Mechanics, character development, storytelling: all are part of the game, and this should - but sometimes doesn't - go without saying.

However, are any of those three things better served by characters acting on knowledge they do not and can not have? Or by players basing their characters' actions on outside knowledge rather than what the character itself would reasonably know? That's the double-headed core question here as I see it; my answers are "no" and "no", and my contention is that they in fact serve the latter two worse.

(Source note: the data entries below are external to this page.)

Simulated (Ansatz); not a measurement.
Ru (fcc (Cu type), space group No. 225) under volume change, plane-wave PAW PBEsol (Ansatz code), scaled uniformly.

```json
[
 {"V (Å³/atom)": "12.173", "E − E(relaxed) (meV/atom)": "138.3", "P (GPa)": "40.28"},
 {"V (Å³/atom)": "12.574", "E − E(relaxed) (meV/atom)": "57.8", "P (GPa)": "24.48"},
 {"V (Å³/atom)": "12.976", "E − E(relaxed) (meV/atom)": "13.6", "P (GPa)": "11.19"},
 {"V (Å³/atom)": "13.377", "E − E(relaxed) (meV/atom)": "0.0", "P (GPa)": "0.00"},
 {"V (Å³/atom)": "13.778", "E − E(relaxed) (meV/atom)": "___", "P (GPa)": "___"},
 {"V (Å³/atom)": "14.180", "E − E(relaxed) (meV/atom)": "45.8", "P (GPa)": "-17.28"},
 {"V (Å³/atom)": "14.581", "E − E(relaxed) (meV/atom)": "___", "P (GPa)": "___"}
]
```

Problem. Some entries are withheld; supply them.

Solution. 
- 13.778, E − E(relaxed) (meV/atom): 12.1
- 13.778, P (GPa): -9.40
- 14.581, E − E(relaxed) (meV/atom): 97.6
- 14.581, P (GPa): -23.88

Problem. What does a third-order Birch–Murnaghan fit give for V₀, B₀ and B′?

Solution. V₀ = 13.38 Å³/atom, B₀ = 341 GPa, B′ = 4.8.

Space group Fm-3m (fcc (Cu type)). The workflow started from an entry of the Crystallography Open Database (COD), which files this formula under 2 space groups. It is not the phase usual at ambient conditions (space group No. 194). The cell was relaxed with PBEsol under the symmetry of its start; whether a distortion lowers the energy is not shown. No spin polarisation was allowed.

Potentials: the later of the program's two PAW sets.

Do you only have adventures in "dungeons" because, you know, that's how D&D was explained (and named) from the beginning? Or have you realized that you can also have adventures in floating palaces, alternate planes, opulent cities, and pirate ships? As Bawylie has explained, the state-of-the-art of roleplaying has evolved a lot in 40 years.
Don't matter much...adventuring is still adventuring when you get right down to it, regardless of the backdrop. :)

Why this matters is that in this public forum...about roleplaying games...you and others repeatedly make false and offensive accusations that people who don't play like you are not roleplaying; that they're powergaming and/or stripping the game down to raw mechanics.
Both of which are, in a way, just more versions of "playing in bad faith" as I see it. I can't speak to the 'strip it down to raw mechanics' as I've not seen that one used (though it's been a long thread, I easily could have missed it many times over), but in my view the 'powergaming' charge holds some water; players who use info they or their characters shouldn't have are - quite often - just looking to squeeze out another advantage for themselves or their party in the same manner as when they build their character(s) to squeeze out every possible numeratic advantage whether it makes in-game sense or not...which to me is also playing in bad faith.